2007-03-07

iTunes and Content Production

iTunes has always been about the music. Well, it was until the podcasts, and then the TV shows, and then the movies. Ohh, and the audiobooks have been there too, and you can get digital booklets with albums....iTunes has always been about the content. We've got that established, but iTunes has mostly been about selling other peoples content.

Plenty of folks are calling for iTunes to be the savior of independent content everywhere. Skip the label and publish directly on iTunes. We've seen a little of that with services like CD Baby and we're starting to see things happen with video too. These things are great, and I hope they continue, but I want to connect the dots a little differently. It almost seems like things are shaping up for Apple themselves to be the content producers.

I pull together 3 nuggets of info to suggest that Apple might want to dive deeper into the content production business.

For starters, they've settled with Apple Records and can now produce music if they really wanted to.

Second, Apple appears to be having some success in their partnership with Nike selling exercise influenced mixes. I own two of them (Crystal Method The Crystal Method - Drive: Nike+ Original Run - Drive: Nike+ Original Run and Aesop Rock Aesop Rock - All Day: Nike+ Original Run - All Day: Nike+ Original Run (Continuous Mix)) and I love them. As of this writing, there are 15 such mixes available for purchase. I don't know who is actually financing these productions, but Apple is pushing them and they are iTunes exclusive.

Finally, we have the impending release of the Apple TV. Mine is on order and I expect to spend about $60 on content as soon as it arrives. I'll be more than happy to spend the money as I've cancelled my cable and I'm saving $60 a month already. Apple will want more reasons for people to buy Apple TVs. One of those reasons could be exclusive content. Just like HBO got a nice boost from The Sopranos and how Howard Stern sold buckets of Sirus subscriptions, Apple could snag customers with some exclusive content of their own and they could pay the production costs to make that happen.

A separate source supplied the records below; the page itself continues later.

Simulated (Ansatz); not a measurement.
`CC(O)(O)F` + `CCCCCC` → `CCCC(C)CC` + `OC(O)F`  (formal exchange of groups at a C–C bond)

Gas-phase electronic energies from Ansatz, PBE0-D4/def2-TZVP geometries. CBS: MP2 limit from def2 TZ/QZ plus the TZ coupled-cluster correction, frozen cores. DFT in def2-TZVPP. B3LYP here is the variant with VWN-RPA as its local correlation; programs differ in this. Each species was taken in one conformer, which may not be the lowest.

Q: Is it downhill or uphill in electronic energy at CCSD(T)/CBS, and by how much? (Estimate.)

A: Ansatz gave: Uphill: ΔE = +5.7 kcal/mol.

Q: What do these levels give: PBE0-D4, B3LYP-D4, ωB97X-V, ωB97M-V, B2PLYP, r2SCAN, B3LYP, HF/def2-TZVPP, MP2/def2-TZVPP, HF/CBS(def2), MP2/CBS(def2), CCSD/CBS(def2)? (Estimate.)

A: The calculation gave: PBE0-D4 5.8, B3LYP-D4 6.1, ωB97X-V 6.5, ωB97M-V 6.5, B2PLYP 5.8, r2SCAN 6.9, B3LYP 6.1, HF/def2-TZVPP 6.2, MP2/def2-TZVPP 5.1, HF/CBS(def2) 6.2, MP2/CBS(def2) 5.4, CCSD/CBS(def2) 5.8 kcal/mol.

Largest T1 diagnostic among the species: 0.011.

Apple has historically had a creative base. How cool would it be for them to start employing some of their users to create content for them? Think about what would happen if the next Lost were an iTunes exclusive. That would seriously shake up the TV world, but it would also piss off the networks they've already signed deals with. Maybe the networks had wording in their contracts that said Apple couldn't produce television shows :)

1 comment:

Jason said...

At least ABC can't say a heck of a lot to Apple, as a certain Mr. Jobs is now on the board of Disney, who owns ABC ;-)

Now, here's a slight curveball to your whole idea. I believe that delving in both content and devices is what has slowly killed Sony. You end up with conflicting objectives, one side wants to innovate on hardware, and the other wants to kill it to protect their investment.

It also lends itself to spreading too thin. I would hate to see Apple make that mistake.